Here is a clip of Rev. Matthew Harrison sharing a funny Wyneken anecdote during a presentation he made this past weekend in Columbus, Indiana (HT: Mollie Hemingway at BJS):
A group of us from our congregation had the privilege of listening to Rev. Harrison speak a few months back at a neighboring congregation, St. John-Amelith, during which he shared this same Wyneken anecdote. Wyneken thought he was at a Prayer Service among German Lutherans, but after witnessing the moaning and groaning of the congregation, supposedly evidencing their "being slain in the Spirit," he knew he was not at home. So, when asked for his thoughts after the Service, he concludes, "I don't know if it was from God or the devil, but it certainly wasn't Lutheran."
Sadly, I am quite certain that Wyneken, and the rest of our Lutheran forebears, would reach the same conclusion after visiting many congregations in the LCMS today. During the Second Great Awakening, the "Holiness Bodies," which originated in Methodism, introduced "new measures" which were meant to work the crowd into a frenzy in order that some might "feel" the Spirit and make a decision to "accept Jesus as their personal Lord and Savior." They held revivals and camp meetings and employed powerful speakers and emotional songs and prayers that resulted in many people behaving in rather strange ways - barking, groaning, moaning, running, climbing walls (or trees), screaming, falling down, singing, etc. - which were said to be evidences of these people being "slain in the Spirit." They introduced the "anxious bench," which was a seat near the preacher (or, preachers - often, multiple preachers were employed at the same time) in which those who were troubled in conscience and sought salvation would sit and be further enticed to "experience" the salvation they sought (an early form of today's popular "altar call" in many places). In short, the "new measures" introduced at that time sought to convince people that they could "experience" God's presence immediately and that the proof of such experiences was to be found in the "evidences" of their emotional reactions/behaviors. They worked the crowd into a frenzy, getting them to respond emotionally, and then told them that their emotional responses were proof that they were experiencing the work of the Spirit.

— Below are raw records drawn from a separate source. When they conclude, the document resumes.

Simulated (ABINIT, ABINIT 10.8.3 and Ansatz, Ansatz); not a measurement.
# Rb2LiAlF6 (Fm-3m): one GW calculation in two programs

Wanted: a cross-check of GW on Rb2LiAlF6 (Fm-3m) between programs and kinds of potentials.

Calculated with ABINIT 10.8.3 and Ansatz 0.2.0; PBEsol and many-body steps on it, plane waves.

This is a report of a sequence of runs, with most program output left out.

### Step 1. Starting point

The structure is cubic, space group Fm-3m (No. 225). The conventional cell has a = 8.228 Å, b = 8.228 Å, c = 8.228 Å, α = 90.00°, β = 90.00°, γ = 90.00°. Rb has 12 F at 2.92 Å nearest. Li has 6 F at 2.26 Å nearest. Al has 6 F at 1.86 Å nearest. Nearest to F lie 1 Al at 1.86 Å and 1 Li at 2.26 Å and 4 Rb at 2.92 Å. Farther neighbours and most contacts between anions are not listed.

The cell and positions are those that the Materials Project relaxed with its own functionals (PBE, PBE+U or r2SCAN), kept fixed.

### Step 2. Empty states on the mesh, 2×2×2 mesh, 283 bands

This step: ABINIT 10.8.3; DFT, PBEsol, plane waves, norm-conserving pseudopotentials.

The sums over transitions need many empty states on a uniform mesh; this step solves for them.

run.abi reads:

Many congregations in the LCMS have adopted the theology behind the "new measures" of old. They may not have people barking or running around during their Services, and they may not have an "anxious bench" set up, but they employ the same false theology: They attempt to create an atmosphere for worship in which people can "experience" God's work among them. They turn the Divine Service into a "worship experience," during which they seek to entertain people and move them emotionally through CCM songs performed by the "praise band," motivational messages delivered by the pastor (er, worship leader), skits performed by the "drama team," videos played on the big screens, testimonies by people in the crowd, and so on, all with the goal of leading people to "experience" God in a relevant and relational way.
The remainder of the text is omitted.